Sunday, July 13, 2008

The community that keeps you... I'm repurposing a lot of content here, and I make no apology! Thoughts come unbidden most of the time, and often when I'm least prepared to blog. The only fair thing to do is to help them eventually migrate to this blog and into your waiting mind.

Mostly, I want to know what you think? What is "the community that keeps you?" How do you build and strengthen your community? Here's what I was thinking at the time...originally posted on Chattanooga-Pagans (local Yahoo! Group):

April 22, 2008 - I'm in Santa Rosa, California right now, attending a communications and social media conference. One of the speakers, Joe Jaffe, made a statement tonight that struck me as profound and particularly appropriate to the recent thread about community. Without going into the entire context, he said, "You are the community that keeps you."

Within the discussion context, the community that keeps me is at once one and many communities. It starts with my family. It includes the extended family of spiritual brothers and sisters I celebrate and work with. It's a group of women who come together for occasional "goddess weekends" and stay in touch as we can. I count people I love but see infrequently in the list, too. It's the temporary community created at CPCG and other gatherings. It's the recurrent community that attends PNO. It's individual friends that join me and make a community of two or more for the myriad of reasons friends come together. It's the ever-changing community made up of whoever happens to be in Spiralady's when I drop by. And it certainly includes this list and, within it, even more subsets.

Each of those individual communities and more make up the larger community. Actually, I like Mel's word - web - better. If I could graph my community as I described it above, it would indeed look like a big web. When I am pulled hard in any one direction, it's the web that keeps me from going too far. When I'm strong and full and whole, my strength reinforces the web and keeps someone else from falling. With or without a defined structure, with all the flaws inherent in an ungoverned, borderless community, that web sustains, nourishes, and supports me and gives me an avenue through which to sustain, nourish, and support others.

When I think, then, about "community," I think about micro and macro. Every interaction I have is either community building or community demolition. I can't separate my personal relationships from my relationship with the larger community. Those personal relationships ARE the larger community. The stronger each point on the web becomes, the stronger the web becomes.

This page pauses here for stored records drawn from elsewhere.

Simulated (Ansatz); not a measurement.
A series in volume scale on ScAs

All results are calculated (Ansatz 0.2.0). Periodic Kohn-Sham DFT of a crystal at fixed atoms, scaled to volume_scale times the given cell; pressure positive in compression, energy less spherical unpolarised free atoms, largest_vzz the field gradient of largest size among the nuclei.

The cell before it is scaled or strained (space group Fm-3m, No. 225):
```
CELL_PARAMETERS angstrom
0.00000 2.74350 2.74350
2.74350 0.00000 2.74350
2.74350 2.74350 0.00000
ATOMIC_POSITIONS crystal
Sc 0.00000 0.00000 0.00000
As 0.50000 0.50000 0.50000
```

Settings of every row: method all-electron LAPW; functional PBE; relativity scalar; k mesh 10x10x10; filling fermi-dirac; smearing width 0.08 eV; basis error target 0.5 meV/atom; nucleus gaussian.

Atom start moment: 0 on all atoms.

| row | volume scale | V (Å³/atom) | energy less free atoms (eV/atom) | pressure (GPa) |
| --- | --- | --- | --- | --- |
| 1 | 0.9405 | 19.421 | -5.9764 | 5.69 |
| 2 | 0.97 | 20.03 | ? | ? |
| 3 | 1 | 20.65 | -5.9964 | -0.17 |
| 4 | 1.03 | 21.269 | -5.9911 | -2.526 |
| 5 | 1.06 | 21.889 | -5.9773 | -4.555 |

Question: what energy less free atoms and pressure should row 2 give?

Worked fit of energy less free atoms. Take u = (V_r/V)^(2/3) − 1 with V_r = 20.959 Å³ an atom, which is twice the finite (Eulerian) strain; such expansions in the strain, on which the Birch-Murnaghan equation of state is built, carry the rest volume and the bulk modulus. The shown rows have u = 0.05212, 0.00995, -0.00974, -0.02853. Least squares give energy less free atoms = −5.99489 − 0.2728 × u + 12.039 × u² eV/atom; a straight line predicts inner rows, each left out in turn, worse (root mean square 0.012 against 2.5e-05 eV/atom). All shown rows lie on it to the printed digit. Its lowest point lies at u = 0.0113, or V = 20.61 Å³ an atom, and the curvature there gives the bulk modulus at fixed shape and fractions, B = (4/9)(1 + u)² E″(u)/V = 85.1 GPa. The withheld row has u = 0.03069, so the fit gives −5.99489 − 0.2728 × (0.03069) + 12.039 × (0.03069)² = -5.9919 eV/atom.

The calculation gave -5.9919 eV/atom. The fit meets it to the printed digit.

I build community one person, one group, and one interraction at a time, and I know others who are doing the same. None of us can claim perfection; we've had to repair the web more than once and there's almost always another hole that needs mending. Fortunately, a good mend is often stronger than the original knot, especially when accompanied by a heartfelt, "Well, that sucked. What can we do better next time?"

If you're reading this, you're part of my web, part of the community that keeps me. Thank you. Keep strengthening your own connections and I'll keep working on mine. Together, we're amazing.